There was a question on SO on how to, in excel, sum all digits in a number until you are left with one single digit. The correct answer, in excel format, turns out to be =1+MOD(A1-1,9) which I wrote as $((n-1) \mod 9)+1$. I tried this it out with several numbers,
n=123: $1+2+3 = 6$ and $((123-1) \mod 9)+1 = 6$n=456: $4+5+6 = 15, 1+5 = 6$ and $((465-1) \mod 9)+1 = 6$n=8910: $8+9+10 = 27, 2+7 = 9$ and $((8910-1) \mod 9)+1 = 9$
Now I try to understand the relationship between summing all the numbers and simply using the formula $((n-1) \mod 9)+1$. Why are these two always equal?
Best Answer
The sum of the digits in any number is congruent to that number modulo $9$. To see why it holds write the number $\overline{z...cba}$, as $a\cdot10^0 + b\cdot 10^1 +...$ and use the fact that the $10 \equiv 1 \pmod 9$. Repeating this step will not change the remainder modulo 9, so eventually we will get a number between $1$ and $9$, as $0$ is impossible.

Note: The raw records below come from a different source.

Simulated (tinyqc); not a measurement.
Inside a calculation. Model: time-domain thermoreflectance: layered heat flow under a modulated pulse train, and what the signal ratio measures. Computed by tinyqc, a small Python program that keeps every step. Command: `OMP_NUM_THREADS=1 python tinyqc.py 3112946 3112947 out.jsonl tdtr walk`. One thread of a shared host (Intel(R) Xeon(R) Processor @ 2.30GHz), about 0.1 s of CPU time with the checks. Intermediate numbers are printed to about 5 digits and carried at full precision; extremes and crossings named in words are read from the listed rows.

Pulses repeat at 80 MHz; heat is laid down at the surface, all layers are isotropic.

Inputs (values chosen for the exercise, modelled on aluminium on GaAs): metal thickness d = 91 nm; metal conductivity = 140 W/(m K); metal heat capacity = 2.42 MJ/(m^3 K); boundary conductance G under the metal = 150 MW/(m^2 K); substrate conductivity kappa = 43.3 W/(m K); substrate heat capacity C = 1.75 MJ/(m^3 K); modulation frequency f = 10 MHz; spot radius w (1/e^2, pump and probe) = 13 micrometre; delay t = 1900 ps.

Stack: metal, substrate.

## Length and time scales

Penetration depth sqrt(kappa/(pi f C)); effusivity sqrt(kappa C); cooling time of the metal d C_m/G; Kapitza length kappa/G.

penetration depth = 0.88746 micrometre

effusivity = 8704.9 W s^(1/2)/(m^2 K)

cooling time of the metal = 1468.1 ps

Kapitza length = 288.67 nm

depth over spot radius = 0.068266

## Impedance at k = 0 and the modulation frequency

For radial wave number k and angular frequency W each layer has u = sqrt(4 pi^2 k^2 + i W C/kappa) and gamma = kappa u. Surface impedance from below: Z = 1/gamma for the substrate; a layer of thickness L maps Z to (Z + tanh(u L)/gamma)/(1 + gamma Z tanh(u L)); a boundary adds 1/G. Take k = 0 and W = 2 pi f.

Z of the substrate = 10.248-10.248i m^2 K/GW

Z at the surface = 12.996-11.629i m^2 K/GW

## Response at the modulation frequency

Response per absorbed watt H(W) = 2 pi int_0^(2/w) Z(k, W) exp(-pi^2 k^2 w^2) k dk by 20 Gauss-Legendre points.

On the other hand we get that $((n-1) \mod 9) + 1$ gives us the remainder of $n$ when divided by $9$. The trick when we first subtract $1$ and add it at the end ensures that we'll get a number between $1$ and $9$, rather than in the congruence class of $9$, which is from $0$ to $8$. In other words you calculate the remainder of $n-1$ modulo 9 and then you just add $1$ as the remainders between $n$ and $n-1$ differ by 1.